Treasury CS Ukur Yatani was on Thursday bullish that the government will realise the big four agenda despite a reduction in the funding of the programmes in recent years.
In the budget estimates read by CS in parliament, the Treasury allocated the president’s legacy projects Sh142.1 billion, an amount considered a drop in the ocean for the programme.
But speaking to journalists after reading the budget, Yatani said most of the projects captured under the big four will be completed by the end of the 2021-22 financial year.
He expounded that the implementation of the projects are at various stages, adding that the government had projects over a period of three years.
“The fact that the allocation for this year is lower than last year, does not mean that we have abandoned the projects.
“It only means that these projects are at different phases of implementation and we are happy with the progress and confident that most of them will be completed in good time,” he said.
The programmes under the umbrella of the big four agenda are food security, affordable housing, universal health care and manufacturing.
However, there have been concerns the president may not realise the programmes before he retires in August next year owing to underfunding and slow pace of implementation.
In a report tabled to parliament on Tuesday, National Assembly’s Budget and Appropriations committee cast doubt on the realisation of the project before the president’s tenure ends.
For instance, the committee chaired by Kieni MP Kanini Kega noted that the universal health care which is supposed to cover one million poor houses at Sh6 billion annually taken off.
“In the 2021-22 financial year, streamlining of functions will be crucial to eliminate duplication and reduce wastage to be able to complete projects on time,” the committee recommended.
Under the housing agenda, a target to deliver 500,000 affordable and decent housing units to Kenyans has fallen short of expectations.
So far, only 1, 370 units have been built.
But the CS said that just like any government project, the government has allocated funds to the big four to ensure their successful and timely competition.
“We are also looking at the continuous implementation of the big 4 agenda because the agenda was not a one-year event. It was a programme that we planned and budgeted over three years- over the mediums term,” he said.
The CS also talked about the pending bills that have continued to balloon despite the president’s directive to clear the same.
Yatani said that his ministry has drafted an amendment to PFM Act to give the Treasury powers to retain allocations to counties and government agencies that do not pay pending bills.
In conjunction with the office of Auditor General, he said his Ministry is set to commission an audit of pending bills in counties.

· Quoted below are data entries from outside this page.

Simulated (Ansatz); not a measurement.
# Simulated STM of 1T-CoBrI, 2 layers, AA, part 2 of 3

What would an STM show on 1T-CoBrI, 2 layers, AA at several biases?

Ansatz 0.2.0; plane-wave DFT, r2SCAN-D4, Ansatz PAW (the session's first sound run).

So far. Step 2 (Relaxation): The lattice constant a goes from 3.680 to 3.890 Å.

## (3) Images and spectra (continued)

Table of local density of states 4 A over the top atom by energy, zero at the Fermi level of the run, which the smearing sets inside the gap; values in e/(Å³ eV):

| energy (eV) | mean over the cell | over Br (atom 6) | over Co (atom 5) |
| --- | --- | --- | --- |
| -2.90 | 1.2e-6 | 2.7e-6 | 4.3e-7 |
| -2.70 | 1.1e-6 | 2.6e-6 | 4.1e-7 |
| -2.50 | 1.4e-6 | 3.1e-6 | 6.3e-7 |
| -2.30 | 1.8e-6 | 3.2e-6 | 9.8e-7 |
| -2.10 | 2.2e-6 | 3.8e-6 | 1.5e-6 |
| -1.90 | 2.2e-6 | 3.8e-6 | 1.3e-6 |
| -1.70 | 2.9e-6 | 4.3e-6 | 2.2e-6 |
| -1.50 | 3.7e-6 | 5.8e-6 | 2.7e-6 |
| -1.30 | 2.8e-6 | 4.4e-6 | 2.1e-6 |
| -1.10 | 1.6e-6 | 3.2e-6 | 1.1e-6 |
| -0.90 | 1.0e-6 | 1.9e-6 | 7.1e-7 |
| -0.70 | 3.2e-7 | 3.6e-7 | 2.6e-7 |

Further, the CS defended the Sh3.6 trillion budget he unveiled yesterday, saying it will spur economic growth.
“The budget has to be high because it not only based on priorities but the scope of our expenditure. The government is widening the economy,” he said.
He added, “A big-budget has an impact on economic growth because those are centres of investment expenditures. If you restrain expenditure, then that multiply effect will not be felt at all.”